- Presidential Address:Macroeconomics and Online Prices
The availability of microeconomic pricing data has produced an empirical revolution in macroeconomics. Two events were the main culprits: First, national statistical offices allowed economists to study the data underlying the construction of the consumer price index (CPI), which gave our profession the chance to tackle many questions that have been open for decades. Second, scanner data from several supermarkets and merchandising companies were made available as well, offering another great opportunity for research. The earlier literature used aggregate price indexes to address questions of price rigidity, the law of one price, cost and exchange rate pass-through, international market segmentation, and so on. The aggregation and the procedures behind the construction of those indexes mask several economic phenomena. The availability of more detailed data has allowed the profession to take a closer look at old questions.1
The microeconomic CPI data has several advantages. The first and most important is its representativeness. Statistical offices invest in the design of the data to make sure they include a representative set of prices for the consumption basket. The second advantage is the long history. When the micro-economic price data are released, researchers generally have access to several years and sometimes decades. This feature is quite important for evaluating pass-through and relative price equilibrium deviations. The disadvantages are many, including the one indicated by Alberto Cavallo in his thesis: micro-economic CPI prices are plagued with unit values.2 Although unit values are [End Page 199] conceivably a very good piece of information for the computation of inflation, they are terrible for understanding price-setting dynamics, especially when evaluating price stickiness. The second disadvantage is that even though the data are representative, CPIs tend to have very few items in each sector, which means that the heterogeneity within sectors is disguised by small samples.

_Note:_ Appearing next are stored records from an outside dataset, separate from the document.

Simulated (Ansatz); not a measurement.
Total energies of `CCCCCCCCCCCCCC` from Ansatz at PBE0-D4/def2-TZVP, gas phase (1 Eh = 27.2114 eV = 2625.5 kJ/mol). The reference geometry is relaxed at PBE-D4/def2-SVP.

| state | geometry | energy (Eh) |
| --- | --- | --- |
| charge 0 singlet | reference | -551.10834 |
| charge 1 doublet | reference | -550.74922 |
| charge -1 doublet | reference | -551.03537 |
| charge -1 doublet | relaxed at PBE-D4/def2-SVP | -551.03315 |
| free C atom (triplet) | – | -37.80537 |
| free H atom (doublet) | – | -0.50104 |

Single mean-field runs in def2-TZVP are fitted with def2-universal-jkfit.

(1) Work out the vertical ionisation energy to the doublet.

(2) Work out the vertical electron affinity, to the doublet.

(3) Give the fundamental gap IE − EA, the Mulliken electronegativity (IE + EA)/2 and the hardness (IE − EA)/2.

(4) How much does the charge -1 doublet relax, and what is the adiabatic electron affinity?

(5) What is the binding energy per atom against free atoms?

The scanner data resolved some of the issues in the CPI data and worsened others. The scope was clearly much bigger, and the extensive product variety allowed researchers to deal with heterogeneity much better. In addition, several scanner data sets have information on cost and quantities, as well as on the prices, which facilitates addressing questions on pass-through. The disadvantages, however, are several. First, scanner data are not representative. The data characteristics vary greatly depending on the data provider, the location, and the time period when the data were collected. Databases available for research are usually from a single retailer, which makes generalization even harder. Furthermore, the quantity data captured by scanner data can be biased. The reason is simple: a supermarket that sells milk at an unusually low price will experience unusually large sales of milk. Using the quantities to determine aggregate implications produces a massive bias. Second, scanner data also has unit values, with prices reported as a ratio of sales over quantities and averaged over a week. Not all scanner data suffer from this problem, but most of the data sets that have been used in the macroeconomic and international literature do. Observing the average price is not necessarily wrong if the question asked is about pass-through or inflation. It is, however, the incorrect data point when addressing questions of price stickiness and price dynamics.3
Alberto Cavallo and I started the Billion Prices Project at MIT (BPP) almost a decade ago to explore how using web methods can improve the collection of prices.4 We use web scraping to download millions of prices every day, from hundreds of retailers in more than seventy countries. The purpose is to collect all the products sold by a store, identify the posted prices every day, and also detect information about sales, promotions, and the like, in which case we collect all prices available. There are some advantages and disadvantages to these data. First, they are not as representative as census [End Page 200] data, but they are more representative than data from a single store, which is the typical source of scanner data. In particular, every U.S. supermarket selling products through an online web page is probably in our data set, not just Safeway. Second, the data are daily and have no...